Hunting Regulations Icon South Carolina Hunting & Fishing

Baiting Laws

Federal rules prohibit the taking of migratory game birds by the aid of baiting, or on or over any baited area, where a person knows or reasonably should know that the area is or has been baited.

It is legal to take migratory game birds including waterfowl, coots and cranes, on or over the following lands or areas that are not otherwise baited areas:

  • Standing crops or flooded standing crops (including aquatics);
  • Standing, flooded or manipulated natural vegetation; flooded harvested croplands; or lands or areas where seeds or grains have been scattered solely as the result of a normal agricultural planting, harvesting, post-harvest manipulation or normal soil stabilization practice;
  • From a blind or other place of concealment camouflaged with natural vegetation;
  • From a blind or other place of concealment camouflaged with vegetation from agricultural crops, as long as such camouflaging does not result in the exposing, depositing, distributing or scattering of grain or other feed; or
  • Standing or flooded standing agricultural crops where grain is inadvertently scattered solely as a result of a hunter entering or exiting a hunting area, placing decoys, or retrieving downed birds.

Who is responsible?

Hunters, guides and landowners are responsible for understanding and obeying regulations about baiting and knowing the conditions of the area to be hunted.

What is baiting?

Baiting means the direct or indirect placing, exposing, depositing, distributing or scattering of salt, grain, or other feed that could serve as a lure or attraction for migratory game birds to, on, or over any areas where hunters are attempting to take them.

What is a baited area?

A baited area is any area on which salt, grain or other feed has been placed, exposed, deposited, distributed or scattered, if that salt, grain or other feed could serve as a lure or attraction for migratory game birds to, on, or over areas where hunters are attempting to take them.

For how long?

An area is considered baited for ten days following the complete removal of all salt, grain or other feed.

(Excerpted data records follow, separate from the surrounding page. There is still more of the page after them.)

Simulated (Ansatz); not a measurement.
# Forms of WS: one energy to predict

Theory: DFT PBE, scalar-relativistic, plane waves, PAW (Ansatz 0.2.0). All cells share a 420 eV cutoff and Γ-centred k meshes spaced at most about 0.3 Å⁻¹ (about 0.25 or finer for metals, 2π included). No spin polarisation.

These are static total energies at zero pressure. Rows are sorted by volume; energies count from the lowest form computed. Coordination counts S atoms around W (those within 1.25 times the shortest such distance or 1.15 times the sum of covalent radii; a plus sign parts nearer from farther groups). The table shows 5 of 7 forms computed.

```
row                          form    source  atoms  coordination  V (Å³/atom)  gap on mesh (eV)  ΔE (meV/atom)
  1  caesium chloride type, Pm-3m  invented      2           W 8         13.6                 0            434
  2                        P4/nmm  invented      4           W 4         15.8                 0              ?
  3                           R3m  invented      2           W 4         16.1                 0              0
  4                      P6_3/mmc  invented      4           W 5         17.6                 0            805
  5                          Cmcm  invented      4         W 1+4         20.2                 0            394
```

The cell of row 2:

What about normal agricultural operations?

Normal agricultural operation means a normal agricultural planting, harvesting, post-harvest manipulation or agricultural practice that is conducted in accordance with official recommendations of State Extension Specialists of the Cooperative Extension Service of the U.S. Department of Agriculture.

What is a normal soil stabilization practice?

A normal soil stabilization practice means a planting for agricultural soil erosion control or post-mining land reclamation conducted in accordance with official recommendations of State Extension Specialists of the Cooperative Extension Service of the U.S. Department of Agriculture for agricultural erosion control. Agricultural erosion control typically involves seeding prior to leaf drop or defoliation, mowing or shredding of crop residue to cover seed, or seeding prior to crop harvest to result in soil-seed contact and/or covering of the seed.

Top sowing of seed to control erosion on impoundment dikes, pond dams, roadways, logging decks, skid trails, power line rights-of-way, or construction sites may be considered erosion control if done according to Clemson Extension Service guidelines.

What is manipulation?

Manipulation means the alteration of natural vegetation or agricultural crops by activities that include, but are not limited to, mowing, shredding, disking, rolling, chopping, trampling, flattening, burning or herbicide treatments. The term manipulation does not include the distributing or scattering of grain, seed or other feed after removal from or storage on the field where grown.

What is considered natural vegetation?

Natural vegetation means any non-agricultural, native or naturalized plant species that grows at a site in response to planting or from existing seeds or other propagules. The term natural vegetation does not include planted millet. However, planted millet that grows on its own in subsequent years after the year of planting is considered natural vegetation.

Hunting over agricultural land?

Nothing in the baiting regulation prohibits the taking of any migratory game bird, including waterfowl, coots, and cranes, on or over standing crops or flooded standing crops (including aquatics); standing, flooded, or manipulated natural vegetation; flooded harvested croplands; or lands or areas where seeds or grains have been scattered solely as the result of a normal agricultural planting, harvesting, post-harvest manipulation or normal soil stabilization practice.

Hunting over agricultural land manipulated for wildlife management?

The baiting regulation does not prohibit the taking of any migratory game bird, EXCEPT waterfowl, coots and cranes, on or over lands or areas that are not otherwise baited areas, and where grain or other feed has been distributed or scattered solely as the result of manipulation of an agricultural crop or other feed on the land where grown, or solely as the result of a normal agricultural operation.

In order to understand the law’s application, the sportsman should know the legal definition of “take,” which refers to the attempt to take as well as the act of taking itself: “Take” means to pursue, hunt, shoot, wound, kill, trap, capture or collect, or attempt to pursue, hunt, shoot, wound, kill, trap, capture or collect.

Equally important to understanding the law is a familiarity with what is meant by normal agricultural operations: that is, what constitutes the recommended agricultural practices in South Carolina for planting corn, millet, wheat, sunflowers or other grains. The Clemson University Extension Service is the authority for this in South Carolina and publishes an agricultural planting guide annually. There is a Clemson Extension Service Office in almost every county.